'Volta', Bjork's sixth album, boasts a horde of big-name collaborators, from maestro R&B producer Timbaland to Antony Hegarty, frontman of Antony and the Johnsons. With these pop credentials, it may have seemed like Bjork was taking a step towards the mainstream. This is definitely not the case. She remains characteristically outlandish and experimental and despite the host of guests on the album, the essence is still very much Bjork with her soaring voice taking centre stage at all times.
'Earth Intruders', the opening track, starts the album off on a high note. It is undeniably a Timbaland creation, but melded well with Bjork's inimitable musical style. Catchy but eccentric, it layers tribal percussions over high-pitched chanting. It manages to avoid being too radio friendly with an outro that features foghorns blowing different notes that form a melody and the ambient noises of seagulls.
Antony Hegarty appears on the album for two duets, 'The Dull Flame of Desire' and 'My Juvenile'. On the first song the partnership is most successful. His voice can be excessively theatrical, but here the interplay between his deep, resonating voice and Bjork's swirling vocals creates a majestic and romantic sound. The 10-piece Icelandic brass choir are used to their fullest extent here, the horns creating maximum emotional impact.
The second of the Timbaland trilogy, 'Innocence', is most characteristic of his trademark hip-hop infused style. It features an aggressive beat, fun electronica noises and upbeat vocals. It is irresistibly ecstatic, with a persistence and urgency matched by Bjork's forceful vocal performance. Although Timbaland's fun, poppy style is very much apparent, it never smothers her distinctive sound.
Mark Bell of techno group LFO provides the production on 'I See Who You Are', where a gentler side to Bjork is explored. Delicate plucked pipa (a Chinese string instrument) mournful horns and sweet lyrics celebrate a lover's body. 'Hope' is similarly guitar based, but with a Spanish tinge and the characteristic booming bass typical of Timbaland.

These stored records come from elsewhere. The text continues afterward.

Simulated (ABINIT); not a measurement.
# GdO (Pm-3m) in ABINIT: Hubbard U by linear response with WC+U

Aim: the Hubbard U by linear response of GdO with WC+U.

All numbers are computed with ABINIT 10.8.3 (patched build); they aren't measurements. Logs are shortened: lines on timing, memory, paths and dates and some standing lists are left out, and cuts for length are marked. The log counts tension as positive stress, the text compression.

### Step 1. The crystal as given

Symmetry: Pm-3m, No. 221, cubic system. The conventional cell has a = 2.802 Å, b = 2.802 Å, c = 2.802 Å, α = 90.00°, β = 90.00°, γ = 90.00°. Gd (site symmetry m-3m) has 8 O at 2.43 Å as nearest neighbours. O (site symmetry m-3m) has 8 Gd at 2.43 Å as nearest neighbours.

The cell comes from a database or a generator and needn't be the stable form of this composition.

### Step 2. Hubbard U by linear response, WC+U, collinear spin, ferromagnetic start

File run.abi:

The defiant 'Declare Independence' is jarring and discordant, with Bjork screaming "Declare Independence, don't let them do that to you" over a thumping drum beat and alien sounding synth guitar. It is the album's least successful foray into innovation and just makes for uncomfortable listening.
The album is a messy jumble of sounds and messages, with some gems in the midst. It may not always work, but it always keeps you guessing, which is what Bjork does best.